Wonder if anyone's come up with a mod for the cockpit which addresses this problem?
I've put the screen back down. The wind noise was improved but, it was just too high for me. I don't like looking through the screen. I find it distracting seeing reflections of the bike in my field of view. There was a noticeable increase in engine noise and I noticed a whine too. Perhaps I didn't give it a fair trial, it is quite windy at the moment and the 'sail' effect of the more vertical screen bothered me too. More adjustment would have been a good idea Mr Honda then I would have been able to see over the screen and I may have liked it better. There's plenty of space to add a couple of extra 'L' slots in the bracket without weakening it.
Katrine didn't get to find out if she found it better on the back. Maybe I'll try it again when we're both on the bike, it only takes five minutes to change.

I've had a play with the rear shock pre-load too. I'm only ten and half stone and I thought that the rear was perhaps a bit too hard when there's only me holding it down. I put that back too couldn't tell any difference! The standard position is perfect when we're both on the bike. Though I expect it may need to be a little firmer when the panniers are full too. Seems strange to make the pre-load adjustment so easy when the bike's near perfect in the standard position. On the bandit I had to adjust it to 2 of 7 for just me and 7 for the both of us and it was awkward to do with the short 'C' spanner. I should eat more cakes then the suspension would need adjusting?

On my way home today using the scenic route! (I only live two miles from work) I was overtaken by another silver Pan 'same as mine'. Watching someone else ride the same bike helps with the learning process. His was the same '52 plate as mine but it was obvious he'd had for a while longer, or he'd had more experience of 'bigger' bikes. From the way he'd caught up so easily and passed to comfortably it was clear that the Pan is better than I am at the moment. He wasn't rushing or showing off, I'm sure of that, as I caught up at the next island. He was just using the bike better.

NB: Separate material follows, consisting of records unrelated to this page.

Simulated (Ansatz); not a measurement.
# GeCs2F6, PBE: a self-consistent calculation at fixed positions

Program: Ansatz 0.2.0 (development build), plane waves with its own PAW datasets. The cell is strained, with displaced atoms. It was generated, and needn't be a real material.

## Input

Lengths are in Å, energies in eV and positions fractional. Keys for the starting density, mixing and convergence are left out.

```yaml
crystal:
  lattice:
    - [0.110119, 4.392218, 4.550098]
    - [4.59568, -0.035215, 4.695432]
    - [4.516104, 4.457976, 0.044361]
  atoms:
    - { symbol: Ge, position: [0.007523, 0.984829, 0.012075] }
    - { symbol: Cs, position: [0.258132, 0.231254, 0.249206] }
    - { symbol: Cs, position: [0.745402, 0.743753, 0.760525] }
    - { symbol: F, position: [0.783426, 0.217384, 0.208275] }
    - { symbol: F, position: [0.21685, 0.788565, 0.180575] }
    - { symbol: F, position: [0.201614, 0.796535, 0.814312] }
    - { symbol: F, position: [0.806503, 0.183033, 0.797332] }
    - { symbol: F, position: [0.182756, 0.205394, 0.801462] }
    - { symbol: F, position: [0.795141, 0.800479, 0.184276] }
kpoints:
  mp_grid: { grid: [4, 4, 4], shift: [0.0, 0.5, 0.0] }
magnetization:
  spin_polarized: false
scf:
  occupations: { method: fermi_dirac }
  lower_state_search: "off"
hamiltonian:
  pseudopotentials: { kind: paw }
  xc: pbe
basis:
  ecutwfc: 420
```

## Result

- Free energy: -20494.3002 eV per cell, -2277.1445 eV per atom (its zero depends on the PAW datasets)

I need to get out there with other Pan riders to watch and learn.

January 22, 2003

Nearly convinced!

Took my pan in this morning for new rear tyre, brake pads and service. Steve said did I want to borrow a bike to go home with. Good idea - and he wheels out an ST1300. I have to agree - it is a nice bike - BUT:-
Isn't it light - bad winds today here - and I got thrown all over the place.
Side stand frightened me silly - the bike goes down so far - never thought it would end.
Instrument panel is crap!!!!!!
Do all 1300's whine?
However, after about a hundred miles (I didn't go home) it begins to grow on you. Handling is very good and so is the response. I also like the look of the bike. Panniers fit better but are fiddly to open and close. All in all a positive and great looking bike.
It was nice to get mine back though!


Went out this morning to go to Watford. Raining - as usual. Now I'm pretty careful checking the bike before I drive off - like those rubber thingys on the wheels and those hard pad things that stop you. However - first real corner I come to and I'm sliding (I know it's wet), back end just goes. Keep it upright, but stop to have a look, make sure the tyre is not flat etc. Next corner - the same thing. Really put off now. Decide to have a fag and think. Look across to the pan and the rear wheel - and guess what? Its a car tyre I've got!!!! Nice flat running surface and razors to corner on. On the phone to my bike shop - new tyre tomorrow. But this is the killer. Steve tells me on the phone that the bridgestone 020 dual compound tyres are great till they wear down, then there is no dual compound - just very soft rubber that wears very very quickly. This has happened in less than 250 miles. BEWARE.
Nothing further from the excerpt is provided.